Declare a function findEnd that takes a parameter N. If N == -1 or Map[N] == -1, return N. If Map[N] == N, return N. Otherwise, return findEnd(Map[N]).
When entering data, if neither attraction has a record, set the right one to the left one. If both have records, set one of the map values to findEnd(the other one). If one has a record and the other does not, set the one without a record's map value to findEnd(the other one).

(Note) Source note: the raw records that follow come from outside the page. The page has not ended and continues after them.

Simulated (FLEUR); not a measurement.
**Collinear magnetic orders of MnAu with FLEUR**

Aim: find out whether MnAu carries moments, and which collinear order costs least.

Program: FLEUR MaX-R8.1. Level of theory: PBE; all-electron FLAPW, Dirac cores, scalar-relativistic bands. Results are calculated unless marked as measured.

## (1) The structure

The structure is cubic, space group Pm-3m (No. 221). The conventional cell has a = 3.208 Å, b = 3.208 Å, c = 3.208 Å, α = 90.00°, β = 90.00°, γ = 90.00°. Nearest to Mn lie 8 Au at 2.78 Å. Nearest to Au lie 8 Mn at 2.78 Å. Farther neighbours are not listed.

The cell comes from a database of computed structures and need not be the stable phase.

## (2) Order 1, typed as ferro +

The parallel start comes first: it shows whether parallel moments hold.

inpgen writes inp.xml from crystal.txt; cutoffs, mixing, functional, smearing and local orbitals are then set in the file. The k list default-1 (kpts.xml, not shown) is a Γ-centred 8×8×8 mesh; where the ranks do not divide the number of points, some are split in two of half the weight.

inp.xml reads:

After collecting the data, declare a map ans to record the maximum number of attractions. Run a loop from 0 to N-1. If findEnd(current number) != -1, increment ans[findEnd(current number)]++ and check for the maximum value. The answer will be the maximum value found.
Sample Code-ZeroJudge D831: Graduation Trip
#include <iostream>
#include <map>
using namespace std;
int N, M;
map<int, int>MAP;
int findEnd(const int N) {
if (N == -1 || MAP[N] == -1) return -1;
if (MAP[N] == N) return N;
return findEnd(MAP[N]);
}
void graduate(const int a, const int b) {
if (MAP[a] == -1 && MAP[b] == -1) {
if (b == 0) {
MAP[a] = b;
MAP[b] = b;
}
else {
MAP[a] = a;
MAP[b] = a;
}
}
else if (MAP[a] != -1 && MAP[b] != -1) {
if (findEnd(MAP[b]) == 0) MAP[findEnd(a)] = 0;
else MAP[findEnd(b)] = findEnd(a);
}
else {
if (MAP[a] != -1) MAP[b] = findEnd(a);
else MAP[a] = findEnd(b);
}
}
int main() {
cin.sync_with_stdio(0);
cin.tie(0);
while (cin >> N >> M) {
if (M == 0) {
cout << "1\n";
continue;
}
MAP.clear();
for (int i = 0; i<N; i++) MAP[i] = -1;
for (int i = 0; i<M; i++) {
int a, b;
cin >> a >> b;
graduate(a, b);
}
map<int, int>ans;
int max = -999;
for (int i = 0; i<N; i++) {
const int tmp = findEnd(i);
if (tmp != -1) ans[tmp]++;
if (ans[tmp] > max) max = ans[tmp];
}
cout << max << "\n";
}
}
//ZeroJudge D831
//Dr. SeanXD我的宇恆,畢業快樂!